TRUMP GETS SMACKED - TWICE
Donald Trump had a baaaaaaaad day in the legal system this morning.
Over the course of an hour, Trump lost his effort at the Supreme Court and saw his lawyer knocked around like a piñata by the U.S. 11th Circuit Court of Appeals.
The Supreme Court turned away a Trump effort to block the House Ways & Means Committee from obtaining his tax returns without any comment. That was his last legal chance to keep the investigators away from the tax returns, which he succeeded in delaying for years.
The more significant case though is probably the Mar-a-Lago documents case that the 11th Circuit was hearing. For one thing, the Justice Department filed a notice yesterday with the court that Special Counsel Jack Smith agrees with all points the government made in their appeal and agrees that the court should end the special master review ordered by Judge Loosie Cannon. Just in case you were wondering how fast Mr. Smith can work while recovering from a bicycle accident, now you know.
The only real question is how quickly the appeals court will put an end to the special master review process. .

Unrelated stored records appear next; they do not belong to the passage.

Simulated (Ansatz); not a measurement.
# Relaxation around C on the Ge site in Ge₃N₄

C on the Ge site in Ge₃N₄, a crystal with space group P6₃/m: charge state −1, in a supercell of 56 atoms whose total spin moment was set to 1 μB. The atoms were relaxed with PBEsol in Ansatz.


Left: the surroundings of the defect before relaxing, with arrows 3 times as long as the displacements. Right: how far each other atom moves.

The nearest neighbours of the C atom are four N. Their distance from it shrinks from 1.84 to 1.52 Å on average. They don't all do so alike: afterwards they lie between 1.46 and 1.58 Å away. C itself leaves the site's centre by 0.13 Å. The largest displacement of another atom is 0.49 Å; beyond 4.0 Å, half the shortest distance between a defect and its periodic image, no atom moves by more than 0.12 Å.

Trump’s lawyer presented a stew of rapidly changing, frequently conflicting, always ephemeral legal arguments in the case, The three-judge appellate panel often reacted with incredulity.
“Think of the extraordinary nature from our perspective: An injunction against the executive branch in a pre-indictment situation,” 11th Circuit Chief Judge William Pryor implored Trump attorney James Trusty during the oral arguments. “Under the separation of powers, the judiciary doesn’t interfere with those kinds of prosecutorial and investigatorial decisions.”
Trump has tossed out one legal argument after the next - it’s an attorney-client privilege issue, now an executive privilege issue; no, it’s really a question of designating presidential vs. personal records; no, actually, the warrant was carried out improperly.
The government had already succeeded in getting part of Loosie Cannon’s order overturned by a different 11th Circuit panel, which included two of the same judges that heard the arguments today. The appeal today is to get her whole order tossed as the special master process has stretched on, grinding the investigation to a halt.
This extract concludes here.